The devil and the Democratic soul

A Report from Netroots Nation:

Like singed hair, the aroma of evil hangs in the air. It’s the smell from the disintegration of American values in the populist, political discourse, these days.

There is a battle for the soul of the Democratic Party. That’s what liberal and progressive bloggers and activists were told, Thursday night, at the sixth annual Netroots Nation gathering in Minneapolis. In separate speeches, former presidential candidate and New Hampshire Gov. Howard Dean, and former Wisconsin Sen. Russ Feingold, implored the conclave to help restore progressive values to the Democrats.

Feingold at Netroots 2011
Fromer Wisconsin Sen. Russ Feingold speaks to the Netroots Nation convention in Minneapolis, June 16, 2011

“Netroots serves as a check” on the values of politics, the government and the media, Feingold said in his keynote address. The success of new media, grassroots politicking, like the online fundraising and outreach in 2006 and 2008, have “terrified” the corporate powers, he said. But what the people of the United States took away from the deep-pocket Republican donors like the Koch brothers, the 2010 Supreme Court decision in Citizens United v. FEC, restored in spades. Feingold called it a “lawless decision.”

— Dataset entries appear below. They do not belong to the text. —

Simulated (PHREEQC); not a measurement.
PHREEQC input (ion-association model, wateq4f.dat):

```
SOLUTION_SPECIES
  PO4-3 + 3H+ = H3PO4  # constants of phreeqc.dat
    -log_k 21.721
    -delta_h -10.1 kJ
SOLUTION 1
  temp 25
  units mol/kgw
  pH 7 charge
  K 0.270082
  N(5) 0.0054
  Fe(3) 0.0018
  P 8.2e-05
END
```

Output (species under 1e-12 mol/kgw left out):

It was a decision that took power away from the American people. The “people know that Republicans are not on their side,” Dean told the group. “The American people know the Tea Party is not on their side.”

The ultra-conservative movement from the Right doesn’t have American values, according to Dean. “Neither,” he said, “is intolerance and hate the way to build a great nation.”

But here’s where the battle comes in. Stinging from the enormous defeat in 2010, Democrats, according to Feingold, established their own Super PACs this spring – a couple of them. If we go down that road, though, Feingold, who has his own progressive PAC, warned, “It’s dancing with the devil.”

That makes the stickers that many of the conference attendees were wearing, Thursday, very appropriate, especially if the Super PAC wins. They were round, red stickers that read, “I’m going to Hell.” Luckily, though, for now, Hell is just a restaurant in downtown Minneapolis. And I, for one, for now, have yet to abandon Hope.